The Chicago mayor’s race went to an unprecedented run-off when well-funded Emanuel, mayor since 2011, failed to clinch the 50 percent of the vote he needed for an outright win on Feb. 24.

Former White House Chief of Staff Emanuel, who has used his campaign chest of more than $10 million to saturate the airwaves, faces Garcia, a veteran Chicago politician who is supported by the powerful Chicago Teachers Union, in the nonpartisan second round on April 7.

Garcia has tapped into disillusionment among some African American, Hispanic and labor union voters who are concerned Emanuel will cut public pensions to solve Chicago’s deep budget crisis and who were against the mayor’s shutting down of almost 50 underpopulated schools in poor neighborhoods.

However, Garcia has struggled to turn his unexpectedly good performance in February into a serious threat to Emanuel.

A poll published Sunday by Ogden & Fry showed Emanuel claiming 55 percent of the vote, with Garcia at 45 percent. The telephone poll of 920 decided voters had a margin of error of plus or minus 3.3 percent.

The race has won national attention as the two Democratic candidates represent two wings of the party. Emanuel, seen as more pro-business, has pulled in donations from hedge fund and Hollywood executives. Garcia has run few television ads and depends on grassroots campaigning.

Both have held back details of how they would cut spending and raise revenue to deal with Chicago’s financial mess, including a massive pending leap in yearly payments the city must make to public workers’ pension funds.

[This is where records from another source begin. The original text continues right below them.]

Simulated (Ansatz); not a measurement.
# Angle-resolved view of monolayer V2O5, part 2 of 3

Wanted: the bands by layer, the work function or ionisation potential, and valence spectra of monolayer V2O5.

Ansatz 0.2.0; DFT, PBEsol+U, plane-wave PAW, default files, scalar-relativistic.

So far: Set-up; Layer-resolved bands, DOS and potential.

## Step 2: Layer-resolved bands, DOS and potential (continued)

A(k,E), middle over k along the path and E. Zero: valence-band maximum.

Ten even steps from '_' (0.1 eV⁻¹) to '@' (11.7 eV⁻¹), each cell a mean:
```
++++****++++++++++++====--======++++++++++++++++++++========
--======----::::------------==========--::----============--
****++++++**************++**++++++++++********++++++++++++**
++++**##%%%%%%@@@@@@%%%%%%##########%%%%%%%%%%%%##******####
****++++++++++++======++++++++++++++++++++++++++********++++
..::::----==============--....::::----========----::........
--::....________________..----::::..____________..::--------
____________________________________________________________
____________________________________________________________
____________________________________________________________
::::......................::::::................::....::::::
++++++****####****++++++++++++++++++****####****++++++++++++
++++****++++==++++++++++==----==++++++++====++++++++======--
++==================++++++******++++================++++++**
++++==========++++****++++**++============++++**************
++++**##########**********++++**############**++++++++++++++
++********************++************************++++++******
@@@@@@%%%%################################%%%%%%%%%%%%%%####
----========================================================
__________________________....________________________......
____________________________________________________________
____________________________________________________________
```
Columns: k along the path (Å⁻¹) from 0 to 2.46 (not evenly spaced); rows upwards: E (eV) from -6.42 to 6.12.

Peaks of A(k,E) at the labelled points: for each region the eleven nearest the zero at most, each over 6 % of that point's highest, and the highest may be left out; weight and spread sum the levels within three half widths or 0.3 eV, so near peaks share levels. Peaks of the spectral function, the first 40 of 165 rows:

The Illinois statewide council of the Service Employees International Union announced on Sunday it was backing Garcia, though locals of the SEIU had squabbled publicly over the endorsement.

“For too long our city has been taken for a ride in the wrong direction, catering to the wealthy while neglecting the needs of our neighborhoods and those of us that reside in them,” said April Verrett, executive vice president of SEIU Healthcare, in a statement on the endorsement.